When I organized lots of fun activities in my day, I made a note of it. I measured this by giving myself a “fun” score out of 10. When there was very little “fun” on a particular day (below 5/10), my daily energy level was down 21.6 percent.

7. Don’t forget about sleep.

Sleeping fewer than 6 hours and 30 minutes a night decreased daily energy by an average of 7 percent. Sleeping 7½ hours gave me an average increase of 2.3 percent. I was surprised that exercise had a more significant positive impact on my energy than sleep duration, but sleep deprivation's negative effects were greater.
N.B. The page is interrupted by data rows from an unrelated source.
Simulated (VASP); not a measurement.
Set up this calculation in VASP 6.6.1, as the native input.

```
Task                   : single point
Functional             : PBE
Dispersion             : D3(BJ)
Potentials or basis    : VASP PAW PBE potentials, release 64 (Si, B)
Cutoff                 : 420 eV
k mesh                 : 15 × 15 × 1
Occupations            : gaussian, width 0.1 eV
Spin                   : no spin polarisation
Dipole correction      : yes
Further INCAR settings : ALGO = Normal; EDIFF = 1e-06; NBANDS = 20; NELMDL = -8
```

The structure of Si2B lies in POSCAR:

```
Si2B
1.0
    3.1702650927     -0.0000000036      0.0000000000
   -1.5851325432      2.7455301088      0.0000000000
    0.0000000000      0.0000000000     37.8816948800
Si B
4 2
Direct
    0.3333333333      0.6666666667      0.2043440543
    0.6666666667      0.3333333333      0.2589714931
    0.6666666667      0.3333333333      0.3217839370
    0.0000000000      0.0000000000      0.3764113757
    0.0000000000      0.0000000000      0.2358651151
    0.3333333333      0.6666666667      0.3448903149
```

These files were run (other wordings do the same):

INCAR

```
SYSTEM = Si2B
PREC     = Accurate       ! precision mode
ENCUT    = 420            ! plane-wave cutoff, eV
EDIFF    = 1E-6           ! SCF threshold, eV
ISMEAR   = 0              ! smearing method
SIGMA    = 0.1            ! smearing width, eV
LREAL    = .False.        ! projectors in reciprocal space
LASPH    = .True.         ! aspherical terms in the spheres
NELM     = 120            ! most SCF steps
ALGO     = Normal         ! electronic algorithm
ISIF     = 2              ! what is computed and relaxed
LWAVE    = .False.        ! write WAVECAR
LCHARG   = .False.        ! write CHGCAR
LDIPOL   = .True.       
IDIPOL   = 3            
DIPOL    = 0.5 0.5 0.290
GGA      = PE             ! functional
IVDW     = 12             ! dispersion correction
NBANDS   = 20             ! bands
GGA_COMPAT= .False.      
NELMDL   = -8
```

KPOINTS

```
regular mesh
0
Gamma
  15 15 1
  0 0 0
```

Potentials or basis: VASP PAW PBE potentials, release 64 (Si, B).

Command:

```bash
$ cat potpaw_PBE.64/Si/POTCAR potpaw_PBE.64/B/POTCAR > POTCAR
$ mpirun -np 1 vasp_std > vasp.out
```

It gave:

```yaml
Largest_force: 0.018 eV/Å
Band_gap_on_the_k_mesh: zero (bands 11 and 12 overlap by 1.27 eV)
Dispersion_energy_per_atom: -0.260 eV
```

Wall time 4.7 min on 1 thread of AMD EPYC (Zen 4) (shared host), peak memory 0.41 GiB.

There were plenty of other interesting (and some unsurprising) results not included here. For example, on the days I drank alcohol, my perceived average energy level was up 0.5 percent. On the day after drinking alcohol it was down 2 percent.

Disclaimer: Obviously this data is subjective. Some of the things that affect energy levels go hand in hand, or may be correlative without being causal. For example, I might be less likely to do exercise the day after drinking. Is it the lack of exercise or the hangover that negatively affects my energy level? I’m not a scientist, and this isn’t a randomized, double-blind research trial.

All I know is I have a pretty good template for living with more energy in the future — and the results speak for themselves. My takeaways? Have more fun, exercise, relax (when you can), and spend way less time in front of screens. It’s easy to pop a multitude of pills and supplements every morning, but, according to my research, making lifestyle improvements is the quickest way to living with more zest.

And the biggie, of course, is using technology to improve our lives but not to rule them. On a day-to-day basis, many of us now spend more time gazing into screens than we do into the eyes of human beings. Escaping the screens may be the secret to living with more energy and vitality.